The United States case filed against Meng Wanzhou, chief financial officer of China’s Huawei Technologies brand, focuses on the company’s suspected ties to two potentially law-breaking businesses. One of these companies is a Tehran telecom equipment seller, while the other is the telecom company’s owner; a holding organization registered in Mauritius.
United States authorities are alleging Meng Wanzhou has deceived international banks in clearing Iranian transactions under the false pretenses that the two companies were separate from Huawei Technologies. However, Huawei controlled them. Huawei continues to maintain that the two Iranian companies are independent of the technology company: Canicula Holdings Ltd. and a telecom equipment seller, Skycom Tech Co. Ltd.
Corporate filings, amongst other documents found by Reuters in both Syria and Iran, clearly show that Huawei, who is the world’s largest supplier of telecommunications networking equipment, is linked closer to the companies than previously expected.
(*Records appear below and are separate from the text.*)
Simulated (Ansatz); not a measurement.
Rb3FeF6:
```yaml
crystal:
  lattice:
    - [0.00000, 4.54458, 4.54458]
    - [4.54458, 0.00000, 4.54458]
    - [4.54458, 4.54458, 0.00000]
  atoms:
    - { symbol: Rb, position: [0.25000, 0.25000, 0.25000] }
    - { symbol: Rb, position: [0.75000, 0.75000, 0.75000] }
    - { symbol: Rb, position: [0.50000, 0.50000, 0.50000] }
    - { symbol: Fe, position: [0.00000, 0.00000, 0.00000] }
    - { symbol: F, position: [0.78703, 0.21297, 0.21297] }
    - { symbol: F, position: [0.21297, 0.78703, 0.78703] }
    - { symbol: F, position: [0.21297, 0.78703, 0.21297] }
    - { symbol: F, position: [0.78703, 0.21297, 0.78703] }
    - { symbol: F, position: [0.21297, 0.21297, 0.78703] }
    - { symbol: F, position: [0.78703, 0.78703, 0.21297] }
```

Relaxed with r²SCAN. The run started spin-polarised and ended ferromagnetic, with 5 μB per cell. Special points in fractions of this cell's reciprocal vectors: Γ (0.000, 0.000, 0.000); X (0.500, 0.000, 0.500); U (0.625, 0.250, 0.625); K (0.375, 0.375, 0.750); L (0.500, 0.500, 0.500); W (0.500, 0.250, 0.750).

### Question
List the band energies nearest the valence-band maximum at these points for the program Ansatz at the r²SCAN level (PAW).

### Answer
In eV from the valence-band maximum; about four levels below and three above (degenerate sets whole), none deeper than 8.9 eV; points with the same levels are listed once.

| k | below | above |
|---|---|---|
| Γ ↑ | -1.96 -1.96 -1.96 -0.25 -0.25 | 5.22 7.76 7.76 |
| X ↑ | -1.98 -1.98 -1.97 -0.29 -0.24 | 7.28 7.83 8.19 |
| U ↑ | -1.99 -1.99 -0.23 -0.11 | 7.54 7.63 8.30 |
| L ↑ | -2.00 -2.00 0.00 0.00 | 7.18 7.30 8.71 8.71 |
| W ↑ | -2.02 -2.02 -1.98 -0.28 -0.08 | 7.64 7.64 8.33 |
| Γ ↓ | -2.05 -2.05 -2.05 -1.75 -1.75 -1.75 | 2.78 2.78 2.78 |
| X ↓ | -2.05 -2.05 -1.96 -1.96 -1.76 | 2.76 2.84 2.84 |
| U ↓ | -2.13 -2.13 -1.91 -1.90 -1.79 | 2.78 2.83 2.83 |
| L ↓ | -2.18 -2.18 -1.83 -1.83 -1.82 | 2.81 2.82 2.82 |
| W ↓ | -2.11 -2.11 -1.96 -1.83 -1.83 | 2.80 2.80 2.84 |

The documents show that a higher-level Huawei executive has been appointed Skycom’s Iranian manager and also indicates that a minimum of three Chinese Huawei associates have signing rights for Huawei and Skycom bank accounts located in Iran. Reuters also uncovered information stating that Middle Eastern lawyers have claimed Huawei conducted business in Syria through Canicula.
It’s possible that the unreported ties between the two Iranian companies and Huawei might impact the U.S. case against CFO Meng Wanzhou. Meng is the daughter of Ren Zhengfei, the founder of Huawei. These unreported ties undermine Huawei’s claims that Skycom was an “arms-length” business associate.
U.S. authorities believe that Huawei took control of Skycom and used it to sell telecom equipment within Iran, enabling them to move funds out through the international banking channels. Due to the deception, United States authorities state that banks processed hundreds of millions worth of transactions that may have violated economic sanctions that Washington had against conducting business with Iran at the time.
Presently, Meng did not wish to respond to any requests for comments, and Huawei refused to answer questions. Iranian’s Canicula offices were not able to be reached, and a Washington Justice Department spokesman declined to comment.